The Aerodynamic Body
While most superheroes are gifted with multiple powers, there are examples of single-powered superheroes, such as The Flash. The creation of writer Gardner Fox and artist Harry Lampert, The Flash possesses super-speed, which includes the ability to "talk, think, act, and run faster than any human being on earth." In true comic-book style, The Flash uses his speed to produce a range of superpowered effects, such as time travel, whirlwinds, invisibility, intangibility, running on water, and appearing to be in more than one place. The Flash, therefore, represents multiple powers conflated into a single power.
Four different characters have assumed the identity of The Flash since his debut in Flash Comics No. 1, January 1940. The first was Jay Garrick, a college science student who acquired his super-speed through inhaling "hard water" vapors. His costume consisted of a red shirt inscribed with a stylized lightning bolt and blue trousers, which originally featured a similar motif running down the sides, accessorized with a blue metal helmet and red ankle boots adorned with wings. Barry Allen, the second incarnation, first wore the sleek, scarlet bodysuit that has become the character's trademark. Allen was a police scientist who gained his power when a lightning bolt hit a rack of chemicals in his laboratory, dousing him with a mix of electrified solutions. The unitard, which Allen stored in his ring, retained the iconographical details of the original costume, including the stylized lightning bolt, now located on the chest, waist, and arms, and the wings, now attached to yellow boots and the identity-concealing hood. Wally West and Bart Allen, the third and fourth incarnations of The Flash, wore facsimiles of Allen's costume.

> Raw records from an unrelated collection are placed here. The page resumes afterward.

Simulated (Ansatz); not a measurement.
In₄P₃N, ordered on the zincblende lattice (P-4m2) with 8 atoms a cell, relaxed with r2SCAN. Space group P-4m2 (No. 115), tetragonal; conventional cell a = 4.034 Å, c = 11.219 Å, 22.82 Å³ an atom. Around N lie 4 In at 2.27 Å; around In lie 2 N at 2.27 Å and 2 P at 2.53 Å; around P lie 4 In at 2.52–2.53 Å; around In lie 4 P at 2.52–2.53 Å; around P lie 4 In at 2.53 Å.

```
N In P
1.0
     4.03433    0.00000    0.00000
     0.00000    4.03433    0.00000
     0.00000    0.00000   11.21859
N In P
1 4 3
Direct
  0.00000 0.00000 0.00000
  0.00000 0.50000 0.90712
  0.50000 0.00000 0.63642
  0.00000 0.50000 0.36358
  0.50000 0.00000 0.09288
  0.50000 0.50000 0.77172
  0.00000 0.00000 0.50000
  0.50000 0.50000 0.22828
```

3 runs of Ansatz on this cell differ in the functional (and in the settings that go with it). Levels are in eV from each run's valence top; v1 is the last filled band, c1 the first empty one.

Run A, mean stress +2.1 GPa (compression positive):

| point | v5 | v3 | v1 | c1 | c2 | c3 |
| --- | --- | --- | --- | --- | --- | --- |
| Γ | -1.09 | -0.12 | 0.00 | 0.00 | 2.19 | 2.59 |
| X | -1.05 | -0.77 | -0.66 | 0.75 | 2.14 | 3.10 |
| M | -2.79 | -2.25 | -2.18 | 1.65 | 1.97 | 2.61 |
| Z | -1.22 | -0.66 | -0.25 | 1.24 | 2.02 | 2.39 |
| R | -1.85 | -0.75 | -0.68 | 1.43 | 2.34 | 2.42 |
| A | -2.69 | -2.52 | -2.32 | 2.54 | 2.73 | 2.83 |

Given the twentieth-century preoccupation with speed, it is not surprising that the first single-powered superhero should be The Flash. In his Manifesto of Futurism (1909), Filippo Tommaso Marinetti wrote, "We affirm that the world's magnificence has been enriched by a new beauty: the beauty of speed." Some Futurists, notably Giacomo Balla, translated the futurist ideal of speed into prescriptive designs for dress. In his Futurist Manifesto of Men's Clothing (1913), Balla wrote, "We want Futurist clothes to be comfortable and practical … dynamic … energetic … flying …"
Jean Paul Gaultier's autumn/winter 1995–96 "Femmes Amazone" collection included a series of bodysuits that quoted the streamlined aerodynamics of The Flash. Featuring an ombréed and graduated dot pattern inspired by electrical circuitry, some versions included printed representations of undergarments. While the concept of infra-apparel and the mediation between privacy and public presentation is a Gaultier leitmotif, in these bodysuits they carry the association of Superman's flaunted underpants. More than an evocation of speed,Eiko Ishioka's "Muscle Suit," Nike's "Swift Suit," and Speedo's "Fastskin" suits are three aerodynamic solutions to the problem of passive drag. Made from super stretch fabrics that mold to the body, they rely on unique seaming to increase velocity and decrease friction. Atair Aerospace's "Twin-Turbine Powered Exoskelton Wing Suit," which expands the concept of skydiving into skyflying, allows its wearer to reach speeds of over two hundred miles per hour. Hussein Chalayan's spring/summer "Echoform" collection featured garments that drew upon the concept of the "man-machine," including an "Aeroplane Dress" that relied on technology from the aircraft industry. For Chalayan, speed transcends the notion of movement to become a symbol, and ultimately a form to be developed. As with The Flash's costume, Chalayan's poetic representations of the aerodynamic body serve as metaphors for freedom, freedom of the laws of physics, surpassing both gravity and velocity.